Opinion
No. 093108
November 9, 1992.
MEMORANDUM OF DECISION
This case has been tried to the court. Upon hearing all of the evidence, the court concludes that the action must be dismissed because the plaintiff corporation existed neither at the time the action was brought nor at any subsequent time.
The allegations in the complaint concern a series of events occurring between September 1983 and March 1986. During this time, the plaintiff corporation, Murtha Trucking Company, Inc., was in existence. On December 29, 1986, however, Murtha Trucking Company, Inc. merged with a separate corporation named Murtha Waste Control Corporation. Murtha Waste Control Corporation was the surviving corporation. In March 1987, Murtha Waste Control Corporation changed its name to Rubber Avenue Enterprises, Inc.

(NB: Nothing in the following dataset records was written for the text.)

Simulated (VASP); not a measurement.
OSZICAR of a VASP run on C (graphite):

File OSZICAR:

A predecessor action to this one, Murtha Trucking Company, Inc. v. Wes Cadillac-Oldsmobile, Inc., No. 79496, was brought in March 1987. That action was dismissed pursuant to Practice Book 251 in June 1989. This action, brought by the same plaintiff, was brought in October 1989. Assuming, for purposes of argument, that it is the filing date of the earlier action that controls, it is nevertheless the case that the plaintiff corporation did not exist on that date, because it had previously been merged with another corporation.
The consequences of a merger in Connecticut are dictated by statute:
Upon the effectiveness of a merger . . .
(a) The merging corporations . . . party to the plan of merger . . . shall be a single corporation, which, in the case of a merger, shall be that corporation designated in the plan of merger as the surviving corporation. . . .
(b) The separate existence of all merging . . . corporations parties to the plan of merger . . . except the surviving or new corporation, shall cease.
(c) The surviving or new corporation shall thereupon and thereafter . . . possess all the rights, privileges, immunities and franchises, as well of a public as of a private nature, of each of the merging corporations; and all property, real, personal and mixed, and all debts due on whatever account, and all other choses in action, and all and every interest, of or belonging to or due to each of the corporations so merged . . . shall be taken and transferred to and vested in such single corporation without further act or deed. . . .
(e) . . . [A]ny claim existing or action or proceeding, civil or criminal, pending by or against any such corporation may be prosecuted as if such merger had not taken place. . . .
Conn. Gen. Stat. 33-369.
Given this statute, when the merger of the plaintiff with Murtha Waste Control Corporation was consummated in December 1986 all of the claims asserted on behalf of the plaintiff in the present action were automatically transferred to Murtha Waste Control Corporation. See All Brand Importers, Inc. v. Department of Liquor Control, 213 Conn. 184, 202, 567 A.2d 1156 (1989). The plaintiff, which then ceased to exist, was, at the time it brought this action, barred from instituting or maintaining the present claims against the defendants because its right of action had been transferred to Murtha Waste Control Corporation. Heit v. Tenneco, Inc., 319 F. Sup. 884, 887-88 (D.Del. 1970). "The plaintiff under this uncontradicted evidence was not a proper party to bring this suit." Citizens' Nat. Life Ins. Co. v. Duff, 91 So. 475, 476 (Ala. 1921).
The action is dismissed.
Dated at Waterbury this 9th day of November, 1992.